We have so given up on so many other parts of the government, and we only stress the Fed because of the dysfunction in Washington.
It's unfair, because in the halls of the boardrooms it's not the Fed that they discuss. It's the technological change that is happening in front of us and how it wipes out clerical jobs, and it is the industrial change in front of us and how it destroys industrial jobs.
The Fed matters plenty to the stock market. If they take rates up, we see the move into the bank stocks and out of the utilities. Just the talk of rates going higher drives the banks up.
We push out the possibility of a rate change, and the money pours into the companies with decent yields, and the banks lose whatever little momentum they have.
But the Fed doesn't control what's happening in the real economy as much as it used to, because of innovation and job exports.
The politicization of all things export makes it difficult to talk about. But you have to keep coming back to that carrier plant in Indiana, the one that United Technologies (UTX) is closing and moving the jobs to Mexico.
On the one hand, no one in this country, certainly no politician, wants to see those jobs exported. But on the other hand most politicians from both parties wanted NAFTA, which allows those same Carrier products to be made by workers for $3 an hour with no pollution control, no pension payments, little or no absenteeism and no health care costs.
I would think that CEO Greg Hayes, who wants very much for the costs of production for United Technologies' Carrier division to come down, would be crazy not to close that factory. I will go a step further, given that I am hosting a corporate governance conference today for TheStreet's sister publication The Deal, it would not shock me for an activist to come after Hayes if he didn't do these kinds of things.
As long as they are legal if not downright encouraged by policymakers, what's the point of building anything here? Remember, Kansas City Southern (KSU) and Union Pacific (UNP) can ship from there to here just as easily as from Indiana to wherever. There's simply no barrier to making the change and no economic reason not to. Our workers do not hold that much of an edge, especially with an increasingly well-educated Mexican labor force and an increasingly weak currency owing to the oil-based nature of the growth portion of Mexico's economy.
The Fed has nothing to do with that; but the Fed never talks about it, it is only Sanders and Trump that do. Who can blame them, but unless they repeal NAFTA, it's all a lot of hot air.

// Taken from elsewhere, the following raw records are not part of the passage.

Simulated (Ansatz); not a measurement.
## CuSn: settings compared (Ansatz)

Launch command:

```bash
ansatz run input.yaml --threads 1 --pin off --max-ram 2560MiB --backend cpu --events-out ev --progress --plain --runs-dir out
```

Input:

Now, the other issue, technology, is a simple matter. Just look at your iPhone. Look at your apps. Look at how many different industries have been displaced by your apps. All of retail is jeopardized by technology.
Much of clerical is jeopardized by it: bricks-and-mortar jobs from online banking; shopping at stores from online shopping, newspaper production from online periodicals, taxi drivers, rental car clerks and even the motors companies themselves from online driver services like Uber, companies that make physical calendars and reminders and the little stores that cater to them, photographers, journalists, doctors, travel agents, real estate people, personal computer-related jobs, I could go on and on.
This kind of employment is going away at lightning speed, perhaps even fast enough to appear in the weaker employment numbers. These are productivity increases, and they don't get reflected straight out in the numbers. We just hear about Growth Seeker portfolio holding Amazon.com (AMZN) over and over.
In fact, the real anomaly is: why haven't wages nationally gone up, given all of the minimum wage moves that have been made? I think it is because that involuntary job loss includes jobs taken away by employers who can't afford to pay the minimum and have, instead, gone to part-time shifts that can easily be set up via the Web, just like you can summon an Uber driver.
So we can stay Fed-centric. We can continue to hammer out concerns over half of a percent or even a percent. All it can do, though, without gigantic infrastructure projects to put people to work, is make things worse by spiking the dollar and making new jobs less likely.
It is pathetic to see articles about how companies are doing buybacks and dividends instead of investing in growth because of the Fed. I don't know a soul in business who doesn't want to expand their business. But I also know that with the exception of some tech and health care companies, there's not much to be gained by spending the money otherwise when it comes to growth.
Those are just stories put out, again, by those who think it is all one big, rate-centric debate.
It's about structural change in industry and in white-collar jobs and where to put these people after they are fired, downsized and digitized, and so far I haven't heard any answers except re-training, and I come back and say, re-training with what money? Who has it?